Apache Pig Known Issues

Missing results in Hive, Spark, Pig, Custom MapReduce jobs, and other Java applications when filtering Parquet data written by Impala

Apache Hive and Apache Spark rely on Apache Parquet's parquet-mr Java library to perform filtering of Parquet data stored in row groups. Those row groups contain statistics that make the filtering efficient without having to examine every value within the row group.

Recent versions of the parquet-mr library contain a bug described in PARQUET-1217. This bug causes filtering to behave incorrectly if only some of the statistics for a row group are written. Starting in CDH 5.13, Apache Impala populates statistics in this way for Parquet files. As a result, Hive and Spark may incorrectly filter Parquet data that is written by Impala.

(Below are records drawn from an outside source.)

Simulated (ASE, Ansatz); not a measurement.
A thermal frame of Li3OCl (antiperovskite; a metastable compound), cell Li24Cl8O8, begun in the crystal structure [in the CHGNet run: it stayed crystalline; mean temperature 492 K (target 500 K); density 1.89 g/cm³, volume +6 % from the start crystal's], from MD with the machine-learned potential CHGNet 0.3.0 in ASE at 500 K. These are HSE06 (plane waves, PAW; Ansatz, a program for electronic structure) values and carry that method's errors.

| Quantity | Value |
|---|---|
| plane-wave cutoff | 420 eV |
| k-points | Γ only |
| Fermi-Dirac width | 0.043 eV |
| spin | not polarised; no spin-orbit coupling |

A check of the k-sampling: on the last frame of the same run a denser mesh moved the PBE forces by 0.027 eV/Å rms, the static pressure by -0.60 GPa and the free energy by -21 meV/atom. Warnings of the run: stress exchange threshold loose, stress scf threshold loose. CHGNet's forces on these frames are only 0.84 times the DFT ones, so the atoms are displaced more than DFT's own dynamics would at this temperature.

In CDH 5.13, Impala started writing Parquet's null_count metadata field without writing the min and max fields. This is valid, but it triggers the PARQUET-1217 bug in the predicate push-down code of the Parquet Java library (parquet-mr). If the null_count field is set to a non-zero value, parquet-mr assumes that min and max are also set and reads them without checking whether they are actually there. If those fields are not set, parquet-mr reads their default value instead.

For integer SQL types, the default value is 0, so parquet-mr incorrectly assumes that the min and max values are both 0. This causes the problem when filtering data. Unless the value 0 itself matches the search condition, all row groups are discarded due to the incorrect min/max values, which leads to missing results.

Affected Products: The Parquet Java library (parquet-mr) and by extension, all Java applications reading Parquet files, including, but not limited to:
  • Hive
  • Spark
  • Pig
  • Custom MapReduce jobs
Affected Versions:
  • CDH 5.13.0, 5.13.1, 5.13.2, and 5.14.0
  • Cloudera Distribution of Apache Spark 2.2 Release 2 and earlier releases on CDH 5.13.0 and later

Who Is Affected: Anyone writing Parquet files with Impala and reading them back with Hive, Spark, or other Java-based components that use the parquet-mr libraries for reading Parquet files.

Severity (Low/Medium/High): High

Impact: Parquet files containing null values for integer fields written by Impala produce missing results in Hive, Spark, and other Java applications when filtering by the integer field.

Immediate Action Required:
  • Upgrade

    You should upgrade to one of the fixed maintenance releases mentioned below.

  • Workaround

    This issue can be avoided at the price of performance by disabling predicate push-down optimizations:
    • In Hive, use the following SET command:

      SET hive.optimize.ppd = false;

    • In Spark, disable the following configuration setting:

      --conf spark.sql.parquet.filterPushdown=false

Addressed in the Following Releases:
  • CDH 5.13.3 and higher
  • CDH 5.14.2 and higher
  • Cloudera Distribution of Apache Spark 2.3 Release 2 and higher

For the latest update on this issue, see the corresponding Knowledge Base article:

TSB:2018-300: Missing results in Hive, Spark, Pig, and other Java applications when filtering Parquet data written by Impala

Hive, Pig, and Sqoop 1 fail in MRv1 tarball installation because /usr/bin/hbase sets HADOOP_MAPRED_HOME to MRv2

This problem affects tarball installations only.

Cloudera Bug: CDH-6640

Resolution: Use workaround.

Workaround: If you are using MRv1, edit the following line in /etc/default/hadoop from
 export HADOOP_MAPRED_HOME=/usr/lib/hadoop-mapreduce
to
export HADOOP_MAPRED_HOME=/usr/lib/hadoop-0.20-mapreduce 

In addition, /usr/lib/hadoop-mapreduce must not exist in HADOOP_CLASSPATH.

Pig fails to read Parquet file (created with Hive) with a complex field if schema not specified explicitly

Affected Versions: CDH 5.1 - 5.12

Fixed in Versions: CDH 5.13 and higher

Cloudera Bug: CDH-15607

Workaround: Provide the schema of the fields in the LOAD statement.